The seats get blue perforated inserts, embossed American flags, and red-and-white stitching. There’s also a red, white, and blue stitched steering wheel, Demonic Red seat belts, and forged carbon-fiber trim.
Outside, the America250 wears star-pattern dual stripes with blue tracer accents, America250 fender decals, and 20-inch Black Noise wheels. The full patriotic treatment is most obvious on White Knuckle-painted models, where the stripe package is exclusive, but buyers can also choose Red Oxide, Night Moves blue, Destroyer Gray, or Diamond Black.
V6 And V8 Lineup
Underneath the stars-and-stripes makeover, it’s still the same Durango buyers have known for years. The base GT Plus AWD uses Dodge’s 3.6-liter Pentastar V6 with 295 hp (220 kW) and 260 lb-ft (352 Nm). Buyers who still think an American celebration should come with eight cylinders can step up to the GT HEMI Plus or GT HEMI Premium, both powered by a 5.7-liter V8 making 360 hp (268 kW).

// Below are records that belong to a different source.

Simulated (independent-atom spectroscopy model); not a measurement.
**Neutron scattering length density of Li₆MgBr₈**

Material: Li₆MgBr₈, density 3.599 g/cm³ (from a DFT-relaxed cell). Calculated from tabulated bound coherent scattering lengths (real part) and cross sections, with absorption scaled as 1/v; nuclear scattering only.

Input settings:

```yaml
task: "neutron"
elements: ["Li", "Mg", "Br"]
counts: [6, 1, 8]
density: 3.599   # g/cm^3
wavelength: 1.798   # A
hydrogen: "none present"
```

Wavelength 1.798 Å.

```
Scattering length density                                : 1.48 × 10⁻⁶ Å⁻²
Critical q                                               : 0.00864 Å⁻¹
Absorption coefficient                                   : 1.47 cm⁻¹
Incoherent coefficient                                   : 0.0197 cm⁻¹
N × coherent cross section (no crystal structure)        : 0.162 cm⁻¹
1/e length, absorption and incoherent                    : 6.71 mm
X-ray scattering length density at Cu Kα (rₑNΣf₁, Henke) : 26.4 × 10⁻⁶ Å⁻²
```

Here’s the interesting part: the V8-powered GT HEMI Plus starts at $51,270. That’s only $1,680 more than the V6 model, which starts at $49,590. In a world where automakers often charge thousands more for appearance packages alone, that feels almost reasonable. Orders open in early April.
While the Durango itself is now old enough to have a learner’s permit, Dodge clearly isn’t done squeezing a few more special editions out of it just yet.